LONDON — Cryptocurrency hedge funds favour four main strategies and we are unlikely to see many above $150 million in assets, according to a leading industry lawyer.
Cryptocurrency focused hedge funds exploded in number last year as bitcoin rallied almost 1,000% against the dollar. Consultancy Autonomous Next estimates that there are over 250 crypto hedge funds globally.
Lawyer John Lore recently spoke to Business Insider about the trends within the subsector. Lore founded Capital Funds Law Group in New York in 2010. The firm specialises in advising hedge funds and asset managers but has advised around 30 cryptocurrency hedge funds over the last two years.
‘Fund managers can employ tactics that would be more difficult in a more crowded space’
Lore said crypto hedge funds generally fall into three buckets: index funds, quant funds, fundamental strategies, which are more long-term, and mining funds.
Index funds are declining in popularity as access to the new asset class gets easier, Lore said. The most popular strategy out of the four is quant, where funds rely on algorithmically programmed trading strategies.
“Those have been particularly popular because of the general tech aspect of cryptocurrency, it tends to draw that crowd,” Lore said of quant strategies.
“Also there’s so little competition, so fund managers can employ tactics that would be more difficult to do in a more crowded space — things like trading on news APIs and other momentum factors. In stocks or bonds, the market responds a lot quicker because there’s a lot more infrastructure built around information flow.”
Lore said the majority of funds are very small — between $5 million and $15 million. He added that he doesn’t expect to see many funds above $150 million in assets emerge in the US for a while. This level is a regulatory threshold in many states.
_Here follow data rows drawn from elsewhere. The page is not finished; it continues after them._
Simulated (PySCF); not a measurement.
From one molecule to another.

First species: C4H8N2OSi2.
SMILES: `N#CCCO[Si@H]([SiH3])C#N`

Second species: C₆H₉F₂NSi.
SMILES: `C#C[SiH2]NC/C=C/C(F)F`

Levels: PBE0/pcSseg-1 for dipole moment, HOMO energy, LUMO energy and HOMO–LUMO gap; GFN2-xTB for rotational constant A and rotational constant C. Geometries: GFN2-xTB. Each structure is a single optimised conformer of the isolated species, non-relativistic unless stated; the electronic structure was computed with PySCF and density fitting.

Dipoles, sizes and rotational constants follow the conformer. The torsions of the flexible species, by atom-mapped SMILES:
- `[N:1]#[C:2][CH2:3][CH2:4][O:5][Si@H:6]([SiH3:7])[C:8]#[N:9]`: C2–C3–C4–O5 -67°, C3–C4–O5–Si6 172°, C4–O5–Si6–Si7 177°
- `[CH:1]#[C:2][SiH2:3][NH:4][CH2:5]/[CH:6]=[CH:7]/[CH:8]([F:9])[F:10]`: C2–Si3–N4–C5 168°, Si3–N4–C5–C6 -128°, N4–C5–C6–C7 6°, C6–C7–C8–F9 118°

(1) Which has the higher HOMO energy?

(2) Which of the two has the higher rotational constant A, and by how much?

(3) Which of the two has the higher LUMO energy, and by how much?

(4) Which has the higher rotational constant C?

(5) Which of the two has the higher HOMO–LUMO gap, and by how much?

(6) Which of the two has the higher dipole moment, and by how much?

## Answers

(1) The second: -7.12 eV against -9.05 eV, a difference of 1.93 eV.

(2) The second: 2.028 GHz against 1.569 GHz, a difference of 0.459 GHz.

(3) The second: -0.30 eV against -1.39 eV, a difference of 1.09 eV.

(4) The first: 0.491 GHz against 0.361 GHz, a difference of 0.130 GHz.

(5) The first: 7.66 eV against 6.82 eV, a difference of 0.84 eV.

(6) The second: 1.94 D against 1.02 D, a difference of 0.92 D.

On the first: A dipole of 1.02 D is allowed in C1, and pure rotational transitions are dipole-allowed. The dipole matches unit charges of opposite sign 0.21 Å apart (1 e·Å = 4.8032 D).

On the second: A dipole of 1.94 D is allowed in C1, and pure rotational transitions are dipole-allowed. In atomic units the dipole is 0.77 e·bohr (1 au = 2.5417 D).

“Currently a combination of market solutions and regulation revisions are going to be needed to allow larger funds that meet the SEC’s investment advisors act,” Lore said. “Right now, under $150 million, certain funds are exempt from registration so that’s where we see most funds operating.”
‘Over time there’ll be fewer players’
Lore, who was visiting London for an event, said the majority of his crypto clients are based in the US, clustered around New York and California. Capital Funds Law Group has also advised funds in places such as Singapore and Dubai.
While the group has advised a large number of funds, Lore said he has turned away many more potential clients because they are not ready for fund management.
“The concern is that a lot of these crypto managers have had very high levels of success in a short amount of time, which doesn’t necessarily translate into being able to raise capital and operate a fund. We look for a team that has 3-5 managers with a mix of finance experience as well as fund operation and certainly capital raising expertise.”
Capital Fund Law Group has developed a programme to try and help develop potential crypto hedge fund managers who don’t quite yet meet the mark. Lore estimates he’s referred around 100 people to this.
Lore said the majority of investors in these new crypto hedge funds are high net worth individuals and, in some limited cases, family offices.
While Lore has seen a surge of inbound activity over the last year, he doesn’t expect the same level of new crypto business as he moves forward.
“Starting in February, each month thereafter we’ve had a record number of inquiries and we believe it is because of the current regulatory uncertainty and the pricing that has created,” he said.
“But we anticipate that, just like any other asset class, over time there’ll be fewer players, more consistent returns, and that we don’t anticipate ourselves being a cryptocurrency fund focused law firm forever. We still represent a lot of traditional hedge funds and private equity funds.”